JIM HALPERIN 上市 Deposited

PROFILE

文章內容
  • The E-Sylum: Volume 7, Number 13, March 28, 2004, Article 17

    PROFILE: JIM HALPERIN

    On Friday, March 19, 2004, The Dallas Morning News
    published a profile of E-Sylum subscriber Jim Halperin
    of Heritage.

    "How does a 15-year-old end up with a secretary, 30
    part-time employees and $100,000 in the bank?

    For the answer, go to James Halperin, co-chairman of the
    board of Dallas-based Heritage Galleries & Auctioneers.
    Thirty-six years ago, as a teenager growing up in
    Massachusetts, Mr. Halperin had his own mail-order business.
    A very successful mail-order business.

    I had ads in magazines like Popular Mechanics and Popular
    Science," Mr. Halperin says. "They weren't original ideas. I
    just targeted people trying to make money at home. Eventually,
    I hit on an idea that worked."

    Told they could join a sales network for a small fee - between
    $4 and $10 - people began sending in money.

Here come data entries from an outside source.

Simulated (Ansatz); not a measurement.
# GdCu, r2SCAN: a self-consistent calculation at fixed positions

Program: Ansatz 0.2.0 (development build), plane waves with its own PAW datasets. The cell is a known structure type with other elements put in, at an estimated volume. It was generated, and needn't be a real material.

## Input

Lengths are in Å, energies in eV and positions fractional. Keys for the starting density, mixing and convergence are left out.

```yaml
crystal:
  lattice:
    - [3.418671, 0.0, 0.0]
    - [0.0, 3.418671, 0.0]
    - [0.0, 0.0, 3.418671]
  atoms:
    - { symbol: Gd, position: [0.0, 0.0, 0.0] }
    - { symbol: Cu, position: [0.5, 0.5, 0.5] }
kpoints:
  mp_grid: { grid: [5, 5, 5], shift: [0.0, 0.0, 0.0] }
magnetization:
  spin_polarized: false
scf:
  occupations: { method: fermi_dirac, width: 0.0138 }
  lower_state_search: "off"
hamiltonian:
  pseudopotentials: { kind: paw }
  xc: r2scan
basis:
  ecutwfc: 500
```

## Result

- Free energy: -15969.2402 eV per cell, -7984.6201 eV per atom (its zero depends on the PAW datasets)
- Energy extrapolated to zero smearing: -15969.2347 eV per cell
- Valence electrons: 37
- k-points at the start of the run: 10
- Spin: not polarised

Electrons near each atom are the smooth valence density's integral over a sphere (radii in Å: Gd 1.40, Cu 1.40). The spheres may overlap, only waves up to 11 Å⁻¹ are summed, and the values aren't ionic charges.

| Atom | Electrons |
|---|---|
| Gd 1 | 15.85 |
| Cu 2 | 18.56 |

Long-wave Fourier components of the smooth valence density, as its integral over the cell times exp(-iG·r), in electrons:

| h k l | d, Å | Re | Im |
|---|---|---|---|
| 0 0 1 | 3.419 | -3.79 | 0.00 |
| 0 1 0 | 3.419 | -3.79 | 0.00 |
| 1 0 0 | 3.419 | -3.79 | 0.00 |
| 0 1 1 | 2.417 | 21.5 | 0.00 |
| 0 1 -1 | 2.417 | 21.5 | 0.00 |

    "Jim was the post office's largest customer in our town," says his
    father, Edward Halperin, 78, now of Atlantis, Fla. "They would
    have sacks and sacks of mail for him."

    Jim needed help with the workload, so he hired neighborhood
    kids to open envelopes and fill orders. A secretary kept things
    organized and drove Jim around town. He was, after all, still too
    young for a driver's license. At one point, Jim's bank account
    contained more than $100,000.

    Then a postal inspector knocked on the family's door.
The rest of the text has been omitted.